ComfyUI Extension: Audio Batch

Authored by set-soft

Created 2 months ago

Updated 11 days ago

1 stars

Audio batch creation, extraction, information, resample, mono and stereo conversion. Also cut, concatenate, blend (mix) and de/normalize. Join/split channels (stereo). Signal generator (sine, square, sawtooth, triangle, sweep, noise). Musical note to frequency. Audio downloader for quick workflows which downloads its example data.

Custom Nodes (0)

README

ComfyUI Audio Batch & Utility Nodes &#x0001F3A7;&#x0001F39B;️

Audio Batch

This repository provides a set of custom nodes for ComfyUI focused on audio batching and common audio processing tasks like channel conversion and resampling. These nodes are designed to help manage and prepare audio data within your ComfyUI workflows, especially when dealing with multiple audio inputs or outputs.

⚙️ Main features

✅ No extra heavy dependencies, we use the same modules as ComfyUI and a small module with ComfyUI helpers

✅ All operations accepts batches (multiple audio in the same noodle)

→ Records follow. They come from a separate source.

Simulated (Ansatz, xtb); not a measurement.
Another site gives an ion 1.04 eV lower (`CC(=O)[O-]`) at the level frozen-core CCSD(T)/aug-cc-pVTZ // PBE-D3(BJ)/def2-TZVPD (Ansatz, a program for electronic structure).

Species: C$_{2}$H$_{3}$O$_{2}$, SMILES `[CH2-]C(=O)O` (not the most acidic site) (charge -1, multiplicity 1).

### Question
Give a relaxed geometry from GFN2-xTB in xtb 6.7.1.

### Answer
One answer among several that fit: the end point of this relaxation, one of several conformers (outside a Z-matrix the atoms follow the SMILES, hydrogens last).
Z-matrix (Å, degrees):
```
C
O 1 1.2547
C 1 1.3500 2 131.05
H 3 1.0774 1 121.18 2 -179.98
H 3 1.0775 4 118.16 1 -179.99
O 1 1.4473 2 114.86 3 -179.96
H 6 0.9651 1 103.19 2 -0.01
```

✅ Batch: create and separate

✅ Conversion: channels and sample rate

✅ Manipulation: cut, concatenate, blend, join/split stereo, de/normalization

✅ QoL: audio information, download audio, musical note to freq, signal generator

✅ Warnings and errors visible in the browser, configurable debug information in the console

✨ Nodes

1. Batch Audios

Display Name: Batch Audios
Internal Name: SET_AudioBatch
Category: audio/batch
Description: Takes two audio inputs (which can themselves be batches) and combines them into a single, larger audio batch. The node handles differences in sample rate, channel count, and length between the two inputs to produce a unified batch.
Inputs:
- audio1 (AUDIO): The first audio input. Can be a single audio item or a batch.
- audio2 (AUDIO): The second audio input. Can be a single audio item or a batch.
Output:
- audio_batch (AUDIO): A single audio object where the waveforms from audio1 and audio2 are concatenated along the batch dimension.
Behavior Details:
- Sample Rate: All audio in the output batch will be resampled to match the sample rate of audio1.
- Channels:
  - If both inputs are mono, the output batch will be mono.
  - If one input is mono and the other is stereo, the mono input will be converted to "fake stereo" (by duplicating its channel), and the output batch will be stereo.
  - If both inputs are stereo, the output batch will be stereo.
  - For more complex multi-channel inputs, it defaults to the maximum channel count of the two inputs with a warning, as advanced downmixing is not performed.
- Length (Samples): All audio clips in the output batch will be padded with silence at the end to match the length of the longest clip (after any resampling).
- Input Batch Handling: If audio1 has B1 items and audio2 has B2 items, the output audio_batch will contain B1 + B2 items.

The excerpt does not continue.